The head chef at West Bromwich Albion, is on a mission to change the way we think about football cuisine
Tell me about you cooking
Fresh British produce excites me. It doesn’t matter whether your cheese comes from down the road or Lancashire, as long as it’s great British produce. We’re trying to take football catering and turn it into restaurant quality. We aim to provide a great day out, with a fantastic football team and a dining experience.
How did you become a chef?
I was a pot washer in my friend’s restaurant when I was 14, but officially I started out when I was 16, prepping potatoes and vegetables. I then went to a bar and grill in Birmingham and also worked at The Orange Tree in Chadwick End, run by Paul Salisbury. I have worked at TGI Fridays, Moseley Golf Club and did contract catering at Wilson Vale. I then went away for a while and started an apprenticeship in teaching at Birmingham College of Food. I still teach there two days a week now.

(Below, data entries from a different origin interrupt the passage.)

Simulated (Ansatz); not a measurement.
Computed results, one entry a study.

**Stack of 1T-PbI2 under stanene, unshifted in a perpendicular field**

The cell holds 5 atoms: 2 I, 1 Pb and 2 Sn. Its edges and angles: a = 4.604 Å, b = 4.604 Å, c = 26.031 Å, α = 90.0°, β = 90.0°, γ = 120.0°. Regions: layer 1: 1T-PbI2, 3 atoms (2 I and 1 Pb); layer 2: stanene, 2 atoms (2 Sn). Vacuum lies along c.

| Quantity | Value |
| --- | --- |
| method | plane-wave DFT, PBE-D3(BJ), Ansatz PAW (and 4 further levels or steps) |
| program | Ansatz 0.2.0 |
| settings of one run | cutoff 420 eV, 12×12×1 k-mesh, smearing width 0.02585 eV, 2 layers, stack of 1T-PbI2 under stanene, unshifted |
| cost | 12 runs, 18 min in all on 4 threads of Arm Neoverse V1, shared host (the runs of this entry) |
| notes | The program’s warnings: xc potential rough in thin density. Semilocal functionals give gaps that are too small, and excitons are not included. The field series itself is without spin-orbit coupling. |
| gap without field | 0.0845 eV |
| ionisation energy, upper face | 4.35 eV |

Describe your perfect meal
I was in Padstow recently and had quality fish and chips while overlooking the harbour – simply fantastic. I also like an eight-course tasting menu, working your way through soups, salads, offals, meats and desserts. I think you taste the food and the quality of the food more than you would if you were to have a two-course meal. You can eat two courses and feel stuffed, while you can have eight and just feel comfortable, as the focus is on quality rather than quantity.
What do you eat when at home?
I like stews, cottage pie and lasagne, but my favourite thing is a fish finger sandwich. I make homemade tartar sauce which I keep in the fridge, and I use thick crusty bread from the bakery.
Who’s the best chef in the world and why, and who’s the best in Birmingham?
One of my favourites is American chef Anthony Bourdain. He’s done a lot of travelling and has been to some amazing places tasting local produce wherever he goes. He wrote Kitchen Confidential – any proper chef should have read this. For Birmingham, I’d say Glyn Purnell. I’ve eaten there and his food is very Brummie orientated and local. He puts a funny spin on his food, it’s quite quirky.
Is the customer always right?
Yes – I always want customer feedback, as it’s the only way the company and I can get better.
What’s the best thing about being a chef?
Working with some fantastic produce, you get to learn something new every day, you’re always learning. I don’t think you’d get that working in an office staring at the computer every day. By talking to visitors and suppliers, you’re always coming up with new tips and things to try.
What’s the worst thing about being a chef?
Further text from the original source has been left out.